Pages

onsdag 17. april 2013

OpsMgr: How to monitor disk space

I always use this as a general guide:
  1. Always calculate both MB and Percentage threshold.
    The drive must exceed both thresholds for a state change to occur. For example, you need a warning when there is less than 5 GB free space on a disk. The warning threshold on a non-system disk is by default 10 % and 2 GB so a 40 GB disk have a 4 GB Percentage threshold (10 %). This disk will be in a warning state when it has less than 2 GB of free space. If you override the MB threshold to 5120 MB and keep the 10 % threshold (on a 40 GB disk), you will not get a warning at 5 GB, but at 4 GB, because 10 % will be the last threshold to be reached. In this example, you would also have to override the Percentage threshold to at least 12.5, or 25 % if this warning should apply to a 20 GB disk as well.
  2. Minimize the number of overrides needed in your environment.
Current Base OS management pack, 6.0.7026.0, do not show percent and MB free values in the Logical Disk free space alerts. To remedy consider to use the addendum management packs from Kevin Holman:  "Logical Disk free space alerts don’t show percent and MB free values in the alert description". If a future Base OS management pack fix this issue, the addendum management packs needs to be removed and the disk monitoring overrides needs to be recreated.
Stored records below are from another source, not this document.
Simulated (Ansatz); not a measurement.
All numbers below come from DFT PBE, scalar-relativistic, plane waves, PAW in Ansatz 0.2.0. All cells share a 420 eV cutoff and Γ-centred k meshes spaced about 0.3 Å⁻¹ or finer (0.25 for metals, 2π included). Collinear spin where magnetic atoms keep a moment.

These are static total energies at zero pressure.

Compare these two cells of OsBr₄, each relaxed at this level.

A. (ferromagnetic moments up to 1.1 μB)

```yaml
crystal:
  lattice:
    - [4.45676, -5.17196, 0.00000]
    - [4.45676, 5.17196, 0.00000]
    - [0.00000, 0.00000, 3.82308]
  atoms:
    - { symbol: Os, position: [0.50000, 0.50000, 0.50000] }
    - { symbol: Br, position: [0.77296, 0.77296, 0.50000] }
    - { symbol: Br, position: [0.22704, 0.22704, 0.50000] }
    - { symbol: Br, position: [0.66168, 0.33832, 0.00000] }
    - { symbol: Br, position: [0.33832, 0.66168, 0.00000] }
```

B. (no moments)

Another issue to consider is if you want alert on warning state. In general, alert on warning state for a three state monitor is something you should not do. This is because the monitor will change the alert when the state changes, instead of creating a new alert. So if you configure alert on warning state and notifications, the change to critical state will not trigger a new notification. In the latest base OS management pack there is an aggregate rollup monitor which can be used for critical alerting from the warning alerts child unit monitor. However if you use the addendum management packs mentioned earlier, this is not included, and can therefore not be used. To remedy this you could use two monitors, one for warning, and one for critical.

To calculate thresholds, use the Logical Disk Free Space Monitor Calculator by Jonathan Almquist.

Start by finding threshold values that best meets your environment. Use this to override all logical disks. If this is not sufficient, look at the disks that do not meet the general monitoring rule and group those that have the same threshold needs. This could be large file share disks or disks where data growth is faster than normal, etc. Then override based on those groups. Use the calculator to find the best threshold values for each group.

A good starting point would be to use the largest disk size, the smallest disk size and the average disk size for both System and Non-System drives in your environment.

You can list drives monitored by OpsMgr with this SQL query (import the list to Excel for sorting and filtering):

 /* [MTV_LogicalDisk] is a View in the OperationsManager database */  
 SELECT [PrincipalName] AS 'Computer'  
    ,[DisplayName_55270A70_AC47_C853_C617_236B0CFF9B4C] AS 'Drive'  
    ,[SizeNumeric_486ADDDB_2EB8_819A_FA24_8F6AB3E29543] AS 'MBSize'  
 FROM [MTV_LogicalDisk]  
 ORDER BY 'Computer', 'Drive'

/* Or (depending on your OpsMgr/Base OS MP version): */
 SELECT [PrincipalName] AS 'Computer'  
    ,[DisplayName] AS 'Drive'  
    ,[SizeNumeric_749AE6FF_BCF2_0852_7B6D_CE73CA77FD8F] AS 'MBSize'  
 FROM [MTV_Microsoft$Windows$Server$2008$LogicalDisk]
 ORDER BY 'Computer', 'Drive'